From within the soql-postgres-adapter repository, start secondary watcher like this:

sbt clean assembly
java -Djava.net.preferIPv4Stack=true -Dconfig.file=/etc/pg-secondary.conf -jar store-pg/target/scala-2.10/store-pg-assembly-3.1.4-SNAPSHOT.jar

Migrations

To run migrations in this project from SBT:

sbt -Dconfig.file=/etc/soda2.conf "coordinator/run-main com.socrata.datacoordinator.primary.MigrateSchema migrate"

Alternatively, to build from scratch and run migrations:

sbt clean
bin/run_migrations.sh

To run migrations without building from scratch: bin/run_migrations.sh

The command is one of migrate, undo, redo, and there is a second optional parameter for undo for the number of changes to roll back.

Running from sbt is recommended in a development environment because it ensures you are running the latest migrations without having to build a new assembly.

Notes

Below is a copy of the email distributed to engineering when breaking changes were made to the secondary watcher architecture:

Hi All, The secondary architecture has been inverted (thank you @robert.macomber). The secondaries (pg, geocoding) are no longer dynamically loaded as jar files in secondary-watcher. But, instead are now their own executable and secondary-watcher is now a library that they use.

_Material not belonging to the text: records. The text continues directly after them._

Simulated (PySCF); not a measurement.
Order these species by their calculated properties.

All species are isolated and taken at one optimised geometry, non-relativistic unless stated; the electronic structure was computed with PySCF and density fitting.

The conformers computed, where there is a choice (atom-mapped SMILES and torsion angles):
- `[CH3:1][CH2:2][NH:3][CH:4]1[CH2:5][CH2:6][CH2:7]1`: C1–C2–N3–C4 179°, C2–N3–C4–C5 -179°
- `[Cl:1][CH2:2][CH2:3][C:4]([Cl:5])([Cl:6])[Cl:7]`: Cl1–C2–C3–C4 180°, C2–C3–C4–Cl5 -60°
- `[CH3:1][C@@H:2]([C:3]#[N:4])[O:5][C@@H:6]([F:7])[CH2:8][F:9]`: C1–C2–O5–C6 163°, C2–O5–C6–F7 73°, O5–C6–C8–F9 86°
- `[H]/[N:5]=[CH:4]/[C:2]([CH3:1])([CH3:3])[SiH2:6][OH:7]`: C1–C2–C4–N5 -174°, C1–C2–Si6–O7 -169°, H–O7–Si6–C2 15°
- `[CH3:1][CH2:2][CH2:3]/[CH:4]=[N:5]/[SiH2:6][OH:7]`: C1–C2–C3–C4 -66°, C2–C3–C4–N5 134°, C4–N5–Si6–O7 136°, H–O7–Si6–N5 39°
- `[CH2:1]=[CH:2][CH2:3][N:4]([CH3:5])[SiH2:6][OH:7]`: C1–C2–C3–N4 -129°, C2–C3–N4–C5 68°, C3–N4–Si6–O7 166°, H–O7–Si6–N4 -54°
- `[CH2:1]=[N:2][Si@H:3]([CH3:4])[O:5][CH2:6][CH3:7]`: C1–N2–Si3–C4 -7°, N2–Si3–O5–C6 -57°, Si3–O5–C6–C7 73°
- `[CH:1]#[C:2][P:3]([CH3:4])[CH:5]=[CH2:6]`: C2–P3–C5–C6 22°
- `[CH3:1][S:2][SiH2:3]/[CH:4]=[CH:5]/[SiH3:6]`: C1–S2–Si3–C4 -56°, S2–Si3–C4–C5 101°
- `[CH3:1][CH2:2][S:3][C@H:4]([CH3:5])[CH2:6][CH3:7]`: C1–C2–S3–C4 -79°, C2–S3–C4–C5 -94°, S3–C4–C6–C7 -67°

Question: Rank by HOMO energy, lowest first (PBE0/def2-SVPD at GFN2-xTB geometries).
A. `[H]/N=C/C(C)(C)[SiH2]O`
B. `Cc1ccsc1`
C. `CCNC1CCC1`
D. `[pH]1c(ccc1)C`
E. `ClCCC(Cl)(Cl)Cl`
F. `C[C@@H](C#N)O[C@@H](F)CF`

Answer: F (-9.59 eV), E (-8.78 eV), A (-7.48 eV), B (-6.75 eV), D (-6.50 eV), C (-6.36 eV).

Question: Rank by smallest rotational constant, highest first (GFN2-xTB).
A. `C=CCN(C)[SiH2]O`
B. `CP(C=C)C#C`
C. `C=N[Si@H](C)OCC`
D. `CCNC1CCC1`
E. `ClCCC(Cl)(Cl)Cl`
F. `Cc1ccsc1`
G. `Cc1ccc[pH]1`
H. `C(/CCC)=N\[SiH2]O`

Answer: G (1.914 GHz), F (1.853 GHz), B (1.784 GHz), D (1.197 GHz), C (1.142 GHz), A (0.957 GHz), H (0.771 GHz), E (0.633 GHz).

The install and start scripts in docs/onramp have been updated (pending merge) -- they also now include the geocoding / region coding secondary.

How to update your stack:

  • Pull main of data-coordinator, soql-postgres-adapter, and geocoding-secondary (if you wish)
  • Fetch docs and check-out branches en-7807 and aerust/en-7807 respectively (branches aren't quite merged but functioning).
  • Run sbt assembly for all of the above scala projects.
  • Update your /etc/soda2.conf file; com.socrata.coordinator.common.secondary.instances should be empty (but still needs to be there :( ). Copy the new config files for the secondaries over to /etc:
sudo cp $DEV_DIR/docs/onramp/services/pg-secondary.conf /etc/
sudo cp $DEV_DIR/docs/onramp/services/geocoding-secondary.conf /etc/

If you want to use the geocoding secondary you will need to add a MapQuest app-token to the config and add it to the secondary_stores_config table in datacoordinator (truth).

  INSERT INTO secondary_stores_config (store_id, next_run_time, interval_in_seconds, is_feedback_secondary) VALUES( 'geocoding', now(), 5, true);
  • You can now run the secondary stores as their own executable. (See `docs/onramp/start.sh for specifics)
  • You can delete your ~/secondary-stores directory 🎉

Thanks, Alexa

Publishing

To publish the library:

  1. update the version.sbt file, create a PR and merge to main
  2. build the data-coordinator-branch job: check PUBLISH and enter the SHA from the version update commit in PUBLISH_SHA. leave the rest of the parameters unused.